Grape Gathering - João Paulo
The earliest English merchants to begin trading with Portugal shipped cloth and cotton to Lisbon and Porto and returned home with wine, fruit, sugar, salt, cork, honey and spices. Most of this wine was grown in the Minho country and bottled at Viana do Castelo and Porto.
As the amount of trade between the two countries increased during the 17th century a number of British firms began establishing bases in Porto and Viana do Castelo. The Portuguese love of dried salt cod led to large amounts of the fish being brought down from Newfoundland and exchanged for the wines.
The British trading families began making permanent homes in Porto and began to take a greater interest in the wines they were exporting, traveling into the Douro region to see for themselves the methods used for wine growing.
The Douro vineyards lie some 100km upstream from Porto, sheltered from the winds of the Atlantic by vast mountain ranges. This region experiences dramatic shifts in temperature from extreme heat in the summer to freezing cold in the winter, with the dry soil producing very light yields per vine. However, it is this unique climate that provides necessary conditions for producing such fine wines.

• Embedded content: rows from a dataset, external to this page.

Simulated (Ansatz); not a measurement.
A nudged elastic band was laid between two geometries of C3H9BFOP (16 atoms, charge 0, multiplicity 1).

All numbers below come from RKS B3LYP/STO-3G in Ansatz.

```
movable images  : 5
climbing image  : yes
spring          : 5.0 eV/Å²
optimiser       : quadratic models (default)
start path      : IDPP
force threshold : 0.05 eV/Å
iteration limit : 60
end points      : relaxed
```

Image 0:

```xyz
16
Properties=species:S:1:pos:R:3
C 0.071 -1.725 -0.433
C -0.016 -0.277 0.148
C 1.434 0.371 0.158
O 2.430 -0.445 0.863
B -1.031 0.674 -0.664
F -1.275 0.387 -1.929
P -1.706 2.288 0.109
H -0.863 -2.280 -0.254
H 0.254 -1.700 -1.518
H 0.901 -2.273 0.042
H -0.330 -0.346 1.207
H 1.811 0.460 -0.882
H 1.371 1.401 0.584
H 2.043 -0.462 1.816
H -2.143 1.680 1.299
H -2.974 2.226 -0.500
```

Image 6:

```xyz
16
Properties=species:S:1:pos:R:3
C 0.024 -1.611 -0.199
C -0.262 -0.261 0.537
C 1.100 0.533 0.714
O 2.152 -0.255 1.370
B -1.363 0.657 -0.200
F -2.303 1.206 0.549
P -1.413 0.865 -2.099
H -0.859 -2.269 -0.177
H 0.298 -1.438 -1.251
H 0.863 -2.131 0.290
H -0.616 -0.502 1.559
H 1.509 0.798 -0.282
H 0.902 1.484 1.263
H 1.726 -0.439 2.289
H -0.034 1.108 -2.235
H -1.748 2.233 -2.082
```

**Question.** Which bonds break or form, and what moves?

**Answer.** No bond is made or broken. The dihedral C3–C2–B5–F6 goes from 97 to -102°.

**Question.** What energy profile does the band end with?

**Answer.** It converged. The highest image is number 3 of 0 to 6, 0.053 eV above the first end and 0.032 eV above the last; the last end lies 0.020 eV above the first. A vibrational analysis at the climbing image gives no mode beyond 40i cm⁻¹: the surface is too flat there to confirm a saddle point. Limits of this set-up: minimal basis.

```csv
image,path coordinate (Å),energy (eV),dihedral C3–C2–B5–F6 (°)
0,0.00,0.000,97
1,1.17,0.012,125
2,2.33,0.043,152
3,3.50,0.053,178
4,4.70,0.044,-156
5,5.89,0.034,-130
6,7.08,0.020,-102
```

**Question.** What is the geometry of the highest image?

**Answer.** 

The vines are grown in terraces, with different grapes being grown at different heights. This use of a wide range of grape varieties is very different from the normal situation of famous wine regions. Even today there are over 150 different varieties of grapes grown within the demarcated region.
The Douro - José Manuel
There exist various tales explaining the origins of the fortified port wine that we know of today. It is often claimed that wine shippers in Portugal started adding brandy to the wines in order to stabilize them during the long voyage. However, others claim that brandy had long been added to the wines for the domestic market in Portugal simply to increase their potency.
Once the English trading companies began to take a greater interest in the actual process of grape growing and wine making they began experimenting with new methods of fermenting, fortifying and maturing. The port wine traders had been pressuring London for a reduction on the duties that had to be paid for the importation of Portuguese wines, and with the Methuen Treaty of 1703 they got their wish. Wines from Portugal were now cheaper in the UK than wines from France and demand increased substantially.
In 1727 the English traders grouped together to form the Factory House in Porto. The Factory was partly a private gentlemen’s club for the English (with its own Church of England chaplain) but primarily it functioned as a means of monopolizing the port trade. The shippers grouped together to increase their power over the growers, but they were seen to be overplaying their hand as they consistently demanded lower prices for the wines they purchased.
Outraged by the demands of the British the Douro farmers petitioned the Marquis de Pombal to intervene. The Marquis established the Alto Douro Wine Company, effectively nationalizing the wine growing industry. From now on the British traders had to buy from the Companhia Geral exclusively. Although the British complained bitterly this move by the Marquis led to a great improvement in the quality of the product as the Alto Douro became the first demarcated wine growing region in the world.
The British protests at home were considered trivial as Pitt focused on the Seven Years War, and Pombal ignored the entirely until he had 26 members of the Factory House executed following riots in Porto. Overtime the Companhia Geral began to accommodate the British shippers, eventually allowing the wealthiest to become members.
By the 1770´s the shipping associations has settled into a comfortable and wealthy relationship with their Portuguese neighbours and in 1786 the Factory House was rebuilt on what was then the Rua Nova dos Ingleses (The New Street of the English). The Factory House and can be visited today, although the name of the street is now Rua do Infante Dom Henrique in Porto, named in memory of Porto´s most famous king and initiator of the Discoveries.
The 19th century was a period of great prosperity for the port labels with many of the original trading houses remaining active to this day.